Skip to content

South Africa: Supreme Court of Appeal acts to protect lending transactions with organs of state

19 October 2022
– 4 Minute Read

DOWNLOAD ARTICLE

South Africa: Supreme Court of Appeal acts to protect lending transactions with organs of state

19 October 2022
- 4 Minute Read

DOWNLOAD ARTICLE

The post-State Capture era in South Africa has seen a large number of ‘self-reviews’ by organs of state.  These involve the organ of state concerned approaching the courts to set its own past decisions aside on the basis that these were unlawfully concluded by past incumbents of senior positions.

While such ‘self-reviews’ are an important corrective action for past abuses, they raise concerns for those in the private sector, including lending institutions, who contracted innocently with these institutions.  

Innocent third parties

The Supreme Court of Appeal (SCA) was again called upon to consider the ‘just and equitable’ remedy in such contexts in Central Energy Fund SOC Ltd and Another v Venus Rays Trade (Pty) Ltd and Others (Case no 119/21) [2022] ZASCA 54 (13 April 2022) – a successful application by the Central Energy Fund SOC Ltd (CEF) and the Strategic Fuel Fund Association NPC (SFF) to the Western Cape High Court to review and set aside certain decisions taken in 2015 and 2016. The decisions concerned the rotation of South Africa’s strategic stock of some 10 million barrels of crude oil (strategic stock) and the transactions undertaken by SFF and the CEF.

These transactions were undertaken without proper internal authority and involved the sale of the strategic oil stock to various third-party oil companies. While certain of the third parties were shown to have engaged in corrupt activities related to the transactions, the matter before the SCA concerned the position of those who were shown to have been entirely innocent of any wrongdoing.  The High Court, in setting aside the relevant transactions had ordered that SFF/CEF to pay ‘out of pocket’ expenses incurred by these innocent parties.  The CEF/SFF took this portion of the judgement on appeal to the SCA.

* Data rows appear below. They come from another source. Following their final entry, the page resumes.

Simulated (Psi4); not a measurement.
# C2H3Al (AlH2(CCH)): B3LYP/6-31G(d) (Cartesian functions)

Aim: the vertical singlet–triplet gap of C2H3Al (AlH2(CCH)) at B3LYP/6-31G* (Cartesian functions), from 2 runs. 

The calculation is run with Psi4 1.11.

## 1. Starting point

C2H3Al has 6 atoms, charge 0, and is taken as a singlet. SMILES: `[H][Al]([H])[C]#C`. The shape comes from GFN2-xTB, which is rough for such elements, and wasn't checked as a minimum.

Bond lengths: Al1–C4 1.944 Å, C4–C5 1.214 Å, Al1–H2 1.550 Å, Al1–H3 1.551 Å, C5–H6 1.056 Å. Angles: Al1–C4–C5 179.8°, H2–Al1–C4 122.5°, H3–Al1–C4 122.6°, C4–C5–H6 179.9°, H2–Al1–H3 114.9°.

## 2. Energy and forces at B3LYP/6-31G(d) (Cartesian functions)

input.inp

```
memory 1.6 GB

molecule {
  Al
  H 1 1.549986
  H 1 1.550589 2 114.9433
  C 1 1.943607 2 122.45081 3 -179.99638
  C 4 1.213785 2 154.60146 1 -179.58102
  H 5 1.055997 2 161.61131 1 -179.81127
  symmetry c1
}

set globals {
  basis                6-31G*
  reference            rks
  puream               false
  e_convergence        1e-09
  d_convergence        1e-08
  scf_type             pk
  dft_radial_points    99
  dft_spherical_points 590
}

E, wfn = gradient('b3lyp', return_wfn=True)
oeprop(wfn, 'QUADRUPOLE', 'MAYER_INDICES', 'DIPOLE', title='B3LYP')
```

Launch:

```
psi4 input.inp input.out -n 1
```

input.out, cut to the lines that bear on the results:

The out-of-pocket expenses in question were, for the most, part financing and hedging costs which were incurred by the oil companies in opening lines of credit to support their purchases and hedging their exposures.  The SCA was scathing in assessing the argument put forward by the CEF/SFF against it being ordered to pay these expenses:

‘As the appellants would have it, innocent third-party financiers such as Contango and Natixis, are required to incur significant losses when the State acts unlawfully, even when they are given assurances by the state entity concerned, and take steps to secure the loans. If these are indeed the risks involved in providing credit, then there is a real danger that it will have a chilling effect on financing, which may become prohibitively expensive. International banks and finance institutions would be reluctant to finance major transactions – crucial to the economy – not only in oil but also in infrastructure and capital projects. Accordingly, the compensation order in this case… serves the broader public interest.’

The SCA confirmed that the approach to innocent third parties is that, although innocent parties are not entitled to benefit from an unlawful contract, they are not required to suffer any loss as a result of the invalidation of a contract.

The SCA also specifically considered the public interest to be served by ensuring that innocent financial institutions supporting state lending should not be adversely affected if the decisions supported are set aside: ‘The public interest is adversely affected if creditors cannot safely finance transactions with organs of state, and are constantly at risk of incurring losses if it turns out that the State acted unlawfully.’

Other case law

This approach by the SCA confirmed the position In Altech Radio Holdings (Pty) Limited and Others v City of Tshwane Metropolitan Municipality 2021 (3) SA 25 (SCA), where the conduct by the state parties (in delaying bringing the self-review as well as their assurances that they intended to honour the transaction concerned and that all internal formalities had been complied with) was considered important in considering the just and equitable remedy and ensuring no loss was suffered, particularly by third party financial institutions relying on the assurances.

In City of Tshwane Metropolitan Municipality v RPM Bricks (Pty) Ltd [2007] ZASCA 28; 2008 (3) SA 1 (SCA) paras 11-12, the SCA also confirmed the principle previously enunciated by it that a person contracting with an organ of state in good faith is entitled to assume that the latter has complied with its internal arrangements and formalities.

The importance of warranties

These judgements confirm the importance of seeking warranties in relation to authority from state parties and of seeking specific assurances from state parties where this appears uncertain in a transactional context.  This is notwithstanding the fact that, as a pure contractual matter, the warranties may be set aside when the contract itself is set aside. Such assurances assist in obtaining a just and equitable outcome from the courts if the contract is ultimately set aside due to unlawfulness on the part of the state parties.